Asset Management Funds In Review
by Charles Idol
Many small investors would be grateful for a service that adjusted their portfolio for diversification
and modified the mix to meet the changing financial climate. While money management services have
been available for such services, usually they required a substantial portfolio and charged a hefty fee.

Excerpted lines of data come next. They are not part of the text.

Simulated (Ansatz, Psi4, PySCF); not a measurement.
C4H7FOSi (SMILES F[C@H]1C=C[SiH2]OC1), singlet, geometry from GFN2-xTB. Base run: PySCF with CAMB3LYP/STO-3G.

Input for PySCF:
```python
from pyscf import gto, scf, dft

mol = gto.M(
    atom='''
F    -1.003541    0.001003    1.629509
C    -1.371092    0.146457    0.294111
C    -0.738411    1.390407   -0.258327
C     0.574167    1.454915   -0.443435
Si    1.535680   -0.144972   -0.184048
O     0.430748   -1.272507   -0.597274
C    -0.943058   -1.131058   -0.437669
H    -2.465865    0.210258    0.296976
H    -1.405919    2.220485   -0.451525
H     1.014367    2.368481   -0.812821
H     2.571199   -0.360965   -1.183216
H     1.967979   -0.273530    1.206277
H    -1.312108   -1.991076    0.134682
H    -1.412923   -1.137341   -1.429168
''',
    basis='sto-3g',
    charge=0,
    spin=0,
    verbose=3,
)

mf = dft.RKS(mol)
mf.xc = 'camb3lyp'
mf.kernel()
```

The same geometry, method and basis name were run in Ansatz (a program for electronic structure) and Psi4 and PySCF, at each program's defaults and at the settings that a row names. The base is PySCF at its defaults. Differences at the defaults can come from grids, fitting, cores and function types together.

These barriers were hurdled in 1989, when Vanguard and Fidelity, the giants of the mutual fund industry,
among others, introduced money management funds. Enough time has passed to permit evaluation of
their performance. How did they do?
Vanguard calls its money management fund the Asset Allocation Fund, while Fidelity refers to its fund as
the Asset Manager Fund. The funds are similar in more than name: each has a policy of diversification
among stocks, bonds and cash reserves, and each has the objective of solving the difficult problem of
timing. The mix of the fund holdings is adjusted to maximize return and minimize risk by anticipating
market conditions. Fidelity makes these decisions in-house, while Vanguard employs the Mellon Capital
Management Corporation as investment adviser for the fund.
Minimum initial investment is modest for each fund: Vanguard requires $3,000, and Fidelity $2,500.
Subsequent investments may be as little as $100 or $200. Both funds offer automatic reinvestment of
distributions, and both are no load.